EVALUATION OF THE SPS THROUGHCARE SUPPORT SERVICE

SUMMARY REPORT

The full document can be viewed here.

Since April 2015, the Scottish Prison Service (SPS) has been providing a dedicated throughcare support service, with 42 Throughcare Support Officers (TSOs) in 11 prisons.

Throughcare involves taking a coordinated approach to the provision of support to people who serve short-term prison sentences (less than four years), from their imprisonment, throughout their sentence, and during their transition back to the community and initial settling-in period.

Reid-Howie Associates carried out an evaluation of the SPS throughcare support service between January and March 2017.

Background and Context

The Scottish Government’s Justice Strategy sets out priorities for all agencies working with those who commit offences. Four of these are particularly relevant to the work of the SPS:

  • Reducing crime, particularly violence and serious organised crime.
  • Reducing the harmful impacts of alcohol and drugs.
  • Preventing criminal behaviour by young people.
  • Reducing reoffending.

The Justice Strategy makes explicit the need to ensure that people released from short sentences are well-prepared for liberation, and provided with effective support following release.

In 2015, the Scottish Government published a review of evidence on “what works” to reduce reoffending and suggested a number of priorities for work to support desistance. These were:

  • Reduced or stabilised substance misuse.
  • The ability to access and sustain suitable accommodation.
  • Finding suitable employment.
  • Improvements in the attitudes or behaviour which lead to offending; greater acceptance of responsibility in managing their own behaviour; and understanding the impact of their offending on victims and their own families.
  • Maintained or improved relationships with families, peers and the community.
  • The ability to access and sustain community support.

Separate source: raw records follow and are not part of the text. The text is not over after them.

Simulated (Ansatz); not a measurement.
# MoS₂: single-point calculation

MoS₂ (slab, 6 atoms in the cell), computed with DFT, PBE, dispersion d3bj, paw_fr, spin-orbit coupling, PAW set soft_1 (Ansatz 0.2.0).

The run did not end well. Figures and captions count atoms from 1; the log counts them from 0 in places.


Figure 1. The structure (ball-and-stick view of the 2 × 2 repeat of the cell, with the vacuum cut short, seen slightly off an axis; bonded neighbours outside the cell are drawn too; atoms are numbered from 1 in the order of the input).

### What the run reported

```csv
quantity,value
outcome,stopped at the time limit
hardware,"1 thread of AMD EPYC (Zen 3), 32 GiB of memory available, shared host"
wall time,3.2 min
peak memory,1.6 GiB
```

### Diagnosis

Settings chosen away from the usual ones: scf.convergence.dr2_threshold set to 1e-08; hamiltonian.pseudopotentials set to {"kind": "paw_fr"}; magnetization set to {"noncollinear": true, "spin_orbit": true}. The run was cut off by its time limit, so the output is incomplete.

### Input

The development of throughcare support in the SPS.

Over the last 15 years, the SPS has developed and extended the scope and complexity of its throughcare support activities. In the early 2000s, it began to introduce Link Centres, to deliver information and advice to men and women in the last six weeks of a sentence. Link Centres were progressively opened to external organisations, allowing specialist services to deliver advice on issues such as housing, health, benefits, employment and other matters.

The SPS throughcare support service

The SPS has been providing a specific throughcare support service since April 2015, taking a coordinated approach to supporting those who serve short-term sentences through the use of Throughcare Support Officers (TSOs).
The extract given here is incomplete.